The Charango (sometimes described as "the SuperUke")

Peruvian semi professional Charango
All Wood Charango
 Charango Armadillo back
Armadillo Backed Charango (Back)
flat back walaycho at ukulele corner
This is a small 5 course (usually) 10 stringed fretted chordophone hailing from South America, more specifically the Andean parts of Bolivia and Peru. the body size is similar to that of a Soprano or Concert Ukulele but the neck is much wider and the headstock much larger to accommodate the 10 strings. It has a similar tuning to a Ukulele too, the 2 strings of a course are tuned in unison apart from the middle pair which are octaves so G4G4~C5C5~E4E5~A4A4~E5E5

Historically it is hard to say what was the root instrument apart from knowing it was a Spanish chordophone rather than Portugues. Mandolins, Lutes, Guitaricos and Bandolas have all been put forward but the most likely candidate is the Vihuela, (a kind of classical Guitar that often only has 5 courses?) . The big thing that sets a Charango apart from any of its root instruments is that traditionally the back and sides of the Charango body was made from the carapace, shell, skin or whatever you want to call it, of a 9 banded armadillo, (quirquincho, mulita), Probably this was because, particularly the indigenous population, didn't have the woodworking and glue technologies to recreate the imported instruments Sometimes, but not often, a gourd has been used and as time has gone on ones fully made from wood have become the most common, partly for the tone and partly for the fragility of the armadillo shell. When they are made of wood though the primitive woodworking technique is still in evidence as usually the back and sides, and sometimes the neck too, are all carved out from a single block of wood and given a bowl backed form (sometimes even carved to look like an armadillo). There are now Charangos that are made with a flat back in a similar fashion to the Ukulele or Guitar with a separate back and sides; these are called Chillador Charangos, (or just Chilladors). the strings were traditionally gut which has now been replaced with nylon, but some are steel strung, (particularly Chilladors), or a mix of both.
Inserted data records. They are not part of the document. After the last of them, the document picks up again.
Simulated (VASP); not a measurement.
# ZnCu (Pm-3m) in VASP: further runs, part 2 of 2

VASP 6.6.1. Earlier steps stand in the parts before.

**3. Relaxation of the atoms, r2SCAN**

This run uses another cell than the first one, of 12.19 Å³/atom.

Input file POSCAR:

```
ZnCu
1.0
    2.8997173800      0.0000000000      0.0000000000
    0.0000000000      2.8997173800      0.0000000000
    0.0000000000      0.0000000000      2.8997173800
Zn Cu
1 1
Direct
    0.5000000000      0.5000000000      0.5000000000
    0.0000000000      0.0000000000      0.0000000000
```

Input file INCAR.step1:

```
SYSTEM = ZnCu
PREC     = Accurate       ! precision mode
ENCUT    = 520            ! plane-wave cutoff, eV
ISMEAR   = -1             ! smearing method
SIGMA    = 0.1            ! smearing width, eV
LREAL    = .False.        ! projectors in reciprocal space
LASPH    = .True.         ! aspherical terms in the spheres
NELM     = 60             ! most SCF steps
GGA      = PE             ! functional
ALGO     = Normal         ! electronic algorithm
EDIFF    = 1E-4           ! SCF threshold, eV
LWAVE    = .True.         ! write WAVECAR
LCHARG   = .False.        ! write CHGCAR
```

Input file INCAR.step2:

Originally the Charango would have a scale length of around 340 - 380 mm (depending on the size of armadillo used perhaps?) but there is a small version called a Walaycho (aka Hualaycho, Maulincho, or Kalampiador) which is similar, and sometimes uses an armadillo shell, that has a scale length of around 300mm and its tuned a fourth or fifth above a Charango, (this sometime has less strings, down to 7 but still in 5 courses and may be a different instrument that is coincidentally similar?). Recently, (the 1980's) larger sizes have come about, the Ronroco or Charangón, a kind of tenor charango, is the most well known with a 420 - 510 mm scale. and fourth or fifth lower tuning. There are larger versions than this too but they have many names and are not widely accepted.